I have no idea what it is like anymore since it is no longer under to stewardship of Joel, and it's been quite a while since I used it.
I like it way better than JIRA (having said that, I haven't used JIRA in years).
If you're a startup, you used to be able to get a two-user account for free -- not sure if they still do it, as Manuscript/Fogbugz got acquired by another company recently.
If it is on a remote server, support using a SQLite virtual table to access it (this does not mean the server needs to use SQLite to store the database, but only that it supports the equivalent of xBestIndex) (for local data you can just use a SQLite database without a virtual table), then you can make up your own queries (although you may need authorization to post messages, to view them shouldn't need authorization). A command-line interface to file issues (as well as to view/download them) is also helpful, and perhaps a HTML interface too. Use whichever interface works best for your use, or all of them, if needed.
- it would make it easier to collaborate. Most issue trackers have a single person assigned to a ticket, but I would want multiple: the person working on it, the person testing it. Other people brought in to answer a single question. A person brought in to do code review. Playing pass-the-baton about who's currently assigned to the ticket is frustrating.
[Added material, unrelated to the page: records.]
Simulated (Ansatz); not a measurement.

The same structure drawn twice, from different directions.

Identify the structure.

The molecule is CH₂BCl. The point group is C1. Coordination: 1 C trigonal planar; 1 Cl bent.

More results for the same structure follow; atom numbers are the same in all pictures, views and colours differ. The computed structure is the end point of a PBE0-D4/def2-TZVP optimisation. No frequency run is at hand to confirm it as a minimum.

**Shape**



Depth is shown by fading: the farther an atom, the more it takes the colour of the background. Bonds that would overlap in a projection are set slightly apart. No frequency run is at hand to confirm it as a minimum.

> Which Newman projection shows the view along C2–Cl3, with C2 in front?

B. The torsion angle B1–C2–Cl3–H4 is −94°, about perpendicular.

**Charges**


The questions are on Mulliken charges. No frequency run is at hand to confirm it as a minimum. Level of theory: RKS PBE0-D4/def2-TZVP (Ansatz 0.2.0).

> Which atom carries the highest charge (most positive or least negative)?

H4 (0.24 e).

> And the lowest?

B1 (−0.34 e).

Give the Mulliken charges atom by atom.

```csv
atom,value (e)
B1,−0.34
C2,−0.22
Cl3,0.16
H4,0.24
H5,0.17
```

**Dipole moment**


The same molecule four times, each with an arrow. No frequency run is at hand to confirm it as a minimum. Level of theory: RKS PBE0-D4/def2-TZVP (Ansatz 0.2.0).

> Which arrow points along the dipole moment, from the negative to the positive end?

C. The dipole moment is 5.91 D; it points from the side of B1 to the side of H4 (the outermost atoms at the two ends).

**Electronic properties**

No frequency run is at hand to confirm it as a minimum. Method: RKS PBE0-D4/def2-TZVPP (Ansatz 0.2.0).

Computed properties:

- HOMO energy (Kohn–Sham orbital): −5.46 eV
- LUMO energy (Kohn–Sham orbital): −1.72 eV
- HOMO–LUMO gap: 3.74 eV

- it would have a more loose issue life cycle. Sometimes a ticket is in a clean state—in progress, finished, deployed. Sometimes it's not. Maybe it got deployed then reverted. Maybe it's waiting on something else. Maybe it's in branch somewhere. Most systems either offer nothing, or require you to set up a rigid set of states and transitions.
Totally agree here. Having a single assignee is total nonsense. Makes you wonder if the people building the tool use it.
> rigid set of states and transitions
I think the whole idea of a set workflow is a relic from the 90's that has little basis in reality, especially in an agile development team.
- Accountability. If it’s everyone’s job, it’s nobody’s job. This is project management 101, every task needs a single person who is responsible for ensuring that task is done.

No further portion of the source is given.